Much is being made of Ron Paul’s decision not to endorse Gary Johnson — at least not yet. I don’t expect to win any popularity points for saying this, but I think people should keep in mind that his son is seeking reelection as a Republican, and he’s not a shoo-in. The race is competitive, and the Republican establishment’s support does make a difference.

I have a great deal of respect for Ron Paul, and his pragmatism is one of the reasons I respect him. He ran and won as a Republican for decades, and often stood alone for liberty in Congress. Personally I think that GOP is dead or dying, and libertarian Republicans should permanently abandon it, but Ron is still a leading voice in that faction.

Bottom line: If there’s any chance that his endorsement could hurt his son’s campaign, he will not give it. And I respect that. But don’t turn a pragmatic political decision into a denunciation of the LP ticket that hasn’t happened, and don’t turn him into some kind of Libertarian leader when he is, in fact, affiliated with an opposing party (although I’d like to see him and Rand and all of the libertarian conservatives join the LP).

Whether Ron Paul eventually endorses Johnson or not, I don’t believe he wants us to sabotage our own party in the year it’s getting more attention than ever. So, enough with the sour grapes. If you can’t support Johnson, stop making critical memes and find someone you can support; maybe your local LP candidates. Be a positive force. Build something rather than tearing the party down through criticism and inaction. Run for office yourself. Johnson is only one Libertarian candidate out of hundreds — maybe more — so don’t allow your personal feelings about him to harm all of those other Libertarians who are promoting liberty at the local level.

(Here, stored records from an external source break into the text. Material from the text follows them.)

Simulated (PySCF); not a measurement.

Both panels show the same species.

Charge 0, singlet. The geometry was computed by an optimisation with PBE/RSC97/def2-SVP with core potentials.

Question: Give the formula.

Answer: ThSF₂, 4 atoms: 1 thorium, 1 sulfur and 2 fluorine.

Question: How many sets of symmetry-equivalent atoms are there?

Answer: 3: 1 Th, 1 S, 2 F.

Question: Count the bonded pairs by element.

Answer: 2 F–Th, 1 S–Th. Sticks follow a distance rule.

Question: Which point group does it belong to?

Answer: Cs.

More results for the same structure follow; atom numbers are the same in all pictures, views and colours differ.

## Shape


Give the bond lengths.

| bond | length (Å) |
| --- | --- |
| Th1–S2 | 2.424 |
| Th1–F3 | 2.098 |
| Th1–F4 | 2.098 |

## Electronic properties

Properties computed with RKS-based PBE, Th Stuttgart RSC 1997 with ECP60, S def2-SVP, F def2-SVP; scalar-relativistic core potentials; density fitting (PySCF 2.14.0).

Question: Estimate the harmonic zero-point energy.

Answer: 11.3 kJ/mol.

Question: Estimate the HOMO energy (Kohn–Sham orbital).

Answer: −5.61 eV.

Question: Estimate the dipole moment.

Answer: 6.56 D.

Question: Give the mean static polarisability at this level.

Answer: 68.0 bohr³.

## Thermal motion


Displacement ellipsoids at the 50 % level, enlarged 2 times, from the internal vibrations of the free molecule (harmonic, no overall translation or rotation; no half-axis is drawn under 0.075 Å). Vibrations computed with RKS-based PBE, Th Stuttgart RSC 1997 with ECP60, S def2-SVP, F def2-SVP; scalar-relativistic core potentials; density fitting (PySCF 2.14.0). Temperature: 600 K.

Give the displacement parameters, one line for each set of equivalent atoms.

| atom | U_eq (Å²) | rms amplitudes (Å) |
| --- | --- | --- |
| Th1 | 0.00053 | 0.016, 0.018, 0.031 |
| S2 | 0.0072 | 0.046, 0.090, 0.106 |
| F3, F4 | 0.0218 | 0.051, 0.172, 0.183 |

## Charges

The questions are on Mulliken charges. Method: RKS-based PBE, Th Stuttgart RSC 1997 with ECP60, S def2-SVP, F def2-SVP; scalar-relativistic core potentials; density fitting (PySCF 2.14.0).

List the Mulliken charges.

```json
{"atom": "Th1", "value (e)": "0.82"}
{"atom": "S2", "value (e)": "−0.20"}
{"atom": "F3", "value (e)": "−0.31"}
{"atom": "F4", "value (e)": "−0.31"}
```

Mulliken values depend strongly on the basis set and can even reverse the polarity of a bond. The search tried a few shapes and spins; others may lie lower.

Or, you could focus on the positive aspects of Johnson’s campaign. Hundreds of thousands of innocent Americans have been locked in cages for cannabis-related crimes, and he openly uses cannabis. How many lives could President Johnson restore? And would those people care how he felt about drivers licenses? What about the Middle Eastern families torn apart by American drones — can you really argue that the election of President Johnson wouldn’t save lives? And what about the two-party system itself, which uses stolen tax dollars and corrupt laws to protect its monopoly on power — if Gary Johnson can deal a blow to this system and clear the way for other Libertarians — Austin Petersen, John Mcafee, Will Coley, whoever — to run competitive campaigns on a level playing field, isn’t that a future worth working for?

All I’m saying is that the Libertarian Party has an opportunity, not just to do well in the presidential race, but to make a difference across the board. To change city councils and school boards. To make their neighbors more free in little ways for the next couple of years. I believe this opportunity and its potential results are worth setting aside ideological differences — or at least agreeing to disagree for the moment — and focusing, instead, on our powerful message of hope, and working together to offer it to a nation that is craving it.